{npm22: 4~candlelight tanka}

I spent years largely hostile towards Ben Franklin – mainly because of some enterprising elementary teacher’s great idea to combine history and civics and penmanship – we had to copy phrases out of Poor Richard’s Almanac. I spent a lot of time being irritated with his attempts at wit, and at the aphorisms and proverbs that teachers said all the time. My sixth grade teacher repeated this particular phrase so often that I wince when I hear it. Yes, yes, we should have gone to be early and gotten things done on time. Yes, that would have been wiser than the scattered eleven-year-old style of homework we did. Yes, thank you we get it.

I was actually a little relieved when I learned it wasn’t a quote from ol’ Ben. From the UK Phrase Finder:

The earliest record of a proverb that approximates to our current version that I can find in print is in The Book of St. Albans, printed in 1486:

As the olde englysshe prouerbe sayth in this wyse. Who soo woll ryse erly shall be holy helthy & zely.
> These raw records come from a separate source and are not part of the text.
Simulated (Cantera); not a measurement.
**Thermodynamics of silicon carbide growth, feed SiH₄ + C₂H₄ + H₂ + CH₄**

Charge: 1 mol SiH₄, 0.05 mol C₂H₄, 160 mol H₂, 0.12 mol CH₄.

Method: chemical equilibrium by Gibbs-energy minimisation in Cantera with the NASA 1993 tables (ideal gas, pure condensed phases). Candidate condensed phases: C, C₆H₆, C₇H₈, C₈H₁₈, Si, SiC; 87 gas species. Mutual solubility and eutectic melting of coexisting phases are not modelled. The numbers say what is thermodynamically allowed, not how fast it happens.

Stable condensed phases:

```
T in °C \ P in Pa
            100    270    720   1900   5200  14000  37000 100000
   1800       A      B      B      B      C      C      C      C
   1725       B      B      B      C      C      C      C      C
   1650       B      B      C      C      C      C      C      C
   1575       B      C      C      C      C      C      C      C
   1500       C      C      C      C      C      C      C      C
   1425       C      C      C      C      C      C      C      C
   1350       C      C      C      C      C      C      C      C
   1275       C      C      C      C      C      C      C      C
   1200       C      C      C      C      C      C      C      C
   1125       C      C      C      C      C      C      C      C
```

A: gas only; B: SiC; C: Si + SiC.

Note: the Middle English word zely comes down to us now as ‘silly’. This has numerous meanings, commonly ‘foolish’. The 1486 meaning was ‘auspicious; fortunate’. So ‘holy helthy & zely’ meant ‘wise, healthy and fortunate’, which isn’t so far from ‘healthy, wealthy and wise’.

I think the most tone-deaf thing about some proverbs and aphorisms is that they’re aimed at everyone, but they’re not meant for everyone. Not everyone could go to bed early and rise early. Some people burned the midnight oil every night to get what they had – to keep it, and to have it to pass on.

Regardless, while Benjamin Franklin’s pseudonymous journal includes the familiar American form of this quote in the 1735 edition, it was first found in book form in Britain – much, much earlier.

“Earley to bed and earley to rise makes a man healthy, wealthy, and wise.” – John Clarke’s Paroemiologia Anglo-Latina, 1639


how far that little candle throws his beams
A simple circle –
Sunrise, wake. Its set brings sleep.